Haas boss Guenther Steiner says he is considering implementing team orders after another race clash between Kevin Magnussen and Romain Grosjean.
Magnussen and Grosjean brushed wheels in Spain, after which they were given a warning, while Steiner was furious in the wake of their first-lap collision in Britain.
Haas is still trying to understand why its VF-19 is experiencing such performance fluctuation, with Magnussen running the newest-spec car while Grosjean is using a Melbourne-spec package.
The close battles, and clashes, between the drivers mean Haas is getting distracted from the main issues that it needs to resolve.
“I am just going to call the race, that’s my job now,” said Steiner. “Tell them what to do.“
“I need to think about it but there are not many options. I think at some stage something needs to be done and I normally try to avoid that as you know, I like racing, I think that’s what we should be doing.
“But if it always works against us I can’t keep letting it happen. We were lucky that nothing got (damaged) but it could have happened again.”
“It doesn’t help to find a solution. It doesn’t help to be always constructive because I’m thinking about things I shouldn’t be thinking about.

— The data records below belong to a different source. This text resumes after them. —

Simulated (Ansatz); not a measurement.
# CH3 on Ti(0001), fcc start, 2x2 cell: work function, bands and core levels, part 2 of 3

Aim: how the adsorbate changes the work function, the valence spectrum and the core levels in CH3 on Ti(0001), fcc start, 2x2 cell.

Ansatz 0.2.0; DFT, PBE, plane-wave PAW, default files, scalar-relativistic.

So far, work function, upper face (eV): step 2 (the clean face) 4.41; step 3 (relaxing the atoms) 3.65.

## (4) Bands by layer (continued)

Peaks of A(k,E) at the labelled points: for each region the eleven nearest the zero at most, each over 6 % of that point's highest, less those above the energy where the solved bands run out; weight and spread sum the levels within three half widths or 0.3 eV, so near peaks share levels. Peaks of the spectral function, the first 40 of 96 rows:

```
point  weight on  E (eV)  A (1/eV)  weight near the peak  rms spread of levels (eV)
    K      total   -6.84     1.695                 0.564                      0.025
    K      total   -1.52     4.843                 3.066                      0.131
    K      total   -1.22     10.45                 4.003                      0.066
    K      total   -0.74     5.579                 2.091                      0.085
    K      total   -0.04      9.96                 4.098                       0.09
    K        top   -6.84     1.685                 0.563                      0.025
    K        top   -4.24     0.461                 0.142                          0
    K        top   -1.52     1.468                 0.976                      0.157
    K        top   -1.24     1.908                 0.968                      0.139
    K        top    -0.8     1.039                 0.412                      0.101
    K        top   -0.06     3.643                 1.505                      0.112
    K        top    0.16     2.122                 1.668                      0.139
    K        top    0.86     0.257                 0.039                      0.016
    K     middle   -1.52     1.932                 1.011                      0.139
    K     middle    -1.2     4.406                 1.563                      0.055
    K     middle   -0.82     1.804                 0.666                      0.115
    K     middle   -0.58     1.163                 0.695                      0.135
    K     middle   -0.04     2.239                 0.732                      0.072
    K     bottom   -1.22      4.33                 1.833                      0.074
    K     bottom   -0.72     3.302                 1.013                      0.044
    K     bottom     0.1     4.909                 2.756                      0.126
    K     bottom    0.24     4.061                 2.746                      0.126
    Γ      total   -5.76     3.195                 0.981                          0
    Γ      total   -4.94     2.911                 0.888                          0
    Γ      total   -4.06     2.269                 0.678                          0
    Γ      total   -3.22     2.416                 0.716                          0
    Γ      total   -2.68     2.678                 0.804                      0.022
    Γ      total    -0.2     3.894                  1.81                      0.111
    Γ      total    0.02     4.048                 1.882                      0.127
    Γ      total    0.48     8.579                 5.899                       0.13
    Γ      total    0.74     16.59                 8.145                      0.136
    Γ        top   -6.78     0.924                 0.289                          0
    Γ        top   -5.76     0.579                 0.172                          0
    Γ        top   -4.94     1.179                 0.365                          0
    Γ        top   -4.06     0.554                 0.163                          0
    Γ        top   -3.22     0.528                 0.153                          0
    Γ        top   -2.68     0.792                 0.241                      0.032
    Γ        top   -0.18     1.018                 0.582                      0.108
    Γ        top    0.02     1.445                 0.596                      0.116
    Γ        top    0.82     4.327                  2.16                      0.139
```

“I should be thinking about everything else. It’s a lot going on, so the more you can focus on your real issue the better it will be.”
Grosjean reverted to a Melbourne-spec car in Britain, having immediately wanted to abandon the update Haas introduced in Spain, and qualified ahead of Magnussen.
But Magnussen’s pace fluctuated throughout the weekend, placing fifth in FP3, and Steiner says the lack of viable conclusions is making Haas’ job even more challenging.
“If we had fully understood it we would know what to do next,” he added.
“We’re still to understand where we are with it. This is the strangest car I have ever worked with. You can qualify sixth, which in reality is eighth [due to Ferrari’s problems], I know that, but we qualify fifth sometimes and then in the race you just drop off to second last. It’s amazing you know?
“I have never… I mean, there hasn’t been many times a car like this has been around. I don’t remember anything like this and therefore it is even more difficult because you cannot even go back.
“If we are always slow… but Kevin without the lock-up would have made it into Q3 pretty easy, but then again in the race we end up being slow. I’m baffled.
“If we had come to the conclusion that the Melbourne car is faster then we would change to the Melbourne car, but we haven’t come to that conclusion because in FP3 look at the time from Kevin. It was an amazing time. Where did it come from? I don’t know.”
Haas will continue to run a split car specification at this weekend's Hungarian Grand Prix.